Mixed equation: sum of $\cos(x)$ term and polynomial in x$

Question

Can you help me with the following equation $$\dfrac{x^2}{2} - \cos x - 1 = 0$$

I cannot find $x.$

Answer 1

$$\dfrac{x^2}{2} - \cos x - 1 = 0 \iff x^2 - 2\cos x - 2 = 0\iff 2\cos x = x^2 - 2$$

This is the type of exercise which may best be approached through graphing the equation. The graph of the equation reveals a parabola-like curve, which is symmetric about the y-axis, and which has two real roots (two solutions), the exact values of which we can approximate:

$\quad x \approx -1.478, \qquad \qquad \qquad x \approx 1.478$.

Answer 2

Lets clean up the equation a bit and see if that leads anywhere.

Firstly use the following trigonometric identity:

$$\cos 2u = 2 \cos^2 u - 1$$

Substituting leaves only squared terms:

$$\frac{x^2}{2} - 2 \cos^2 \frac{x}{2} = 0$$

$$\left(\frac{x}{2}\right)^2 = \cos^2 \frac{x}{2}\iff \frac{x}{2} = \pm \cos\frac{x}{2}$$

The solution to $\cos \theta = \theta$ is $\theta \approx 0.739085$ (see this question) so your solution is $x\approx\pm 1.47817$.

Answer 3

This class of equations cannot be solved analytically but only using a numerical method. For sure, as suggested by amWhy, graphing the equation is avery good practice which allows to see the shape of the function and to locate more or less accurately where are the roots.

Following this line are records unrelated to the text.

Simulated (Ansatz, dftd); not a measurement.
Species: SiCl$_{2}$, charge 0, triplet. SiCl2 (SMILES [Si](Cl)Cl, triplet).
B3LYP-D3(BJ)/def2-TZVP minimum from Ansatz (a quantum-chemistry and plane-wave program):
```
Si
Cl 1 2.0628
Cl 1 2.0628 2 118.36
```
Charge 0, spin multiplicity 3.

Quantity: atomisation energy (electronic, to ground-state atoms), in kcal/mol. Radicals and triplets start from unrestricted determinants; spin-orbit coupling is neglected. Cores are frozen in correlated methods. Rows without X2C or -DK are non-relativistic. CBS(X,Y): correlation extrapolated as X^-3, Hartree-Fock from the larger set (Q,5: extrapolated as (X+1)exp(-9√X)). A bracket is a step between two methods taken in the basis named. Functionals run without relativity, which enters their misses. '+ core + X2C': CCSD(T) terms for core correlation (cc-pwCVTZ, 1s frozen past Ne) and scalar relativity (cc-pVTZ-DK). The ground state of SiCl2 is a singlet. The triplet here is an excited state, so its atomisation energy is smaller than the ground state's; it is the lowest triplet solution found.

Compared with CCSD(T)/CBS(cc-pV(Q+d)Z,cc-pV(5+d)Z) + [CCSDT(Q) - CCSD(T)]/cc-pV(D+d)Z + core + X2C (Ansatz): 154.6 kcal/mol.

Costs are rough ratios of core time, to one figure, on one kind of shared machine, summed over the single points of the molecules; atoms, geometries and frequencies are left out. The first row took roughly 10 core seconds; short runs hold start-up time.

If you want to polish the root (basically to any accuracy you could desire), Newton method is very good—provided that you have a "reasonable" guess of the root you are looking for.

For your specific problem, say that the root is close to $1.5$; we shall name it $x_\text{old}$. Now, Newton iterations make the update according to the following scheme: $$x_\text{new} = x_\text{old} - \frac{f(x_\text{old})}{f'(x_\text{old})}.$$

This produces the following iterates: $1.47827, 1.47817, \dotsc$.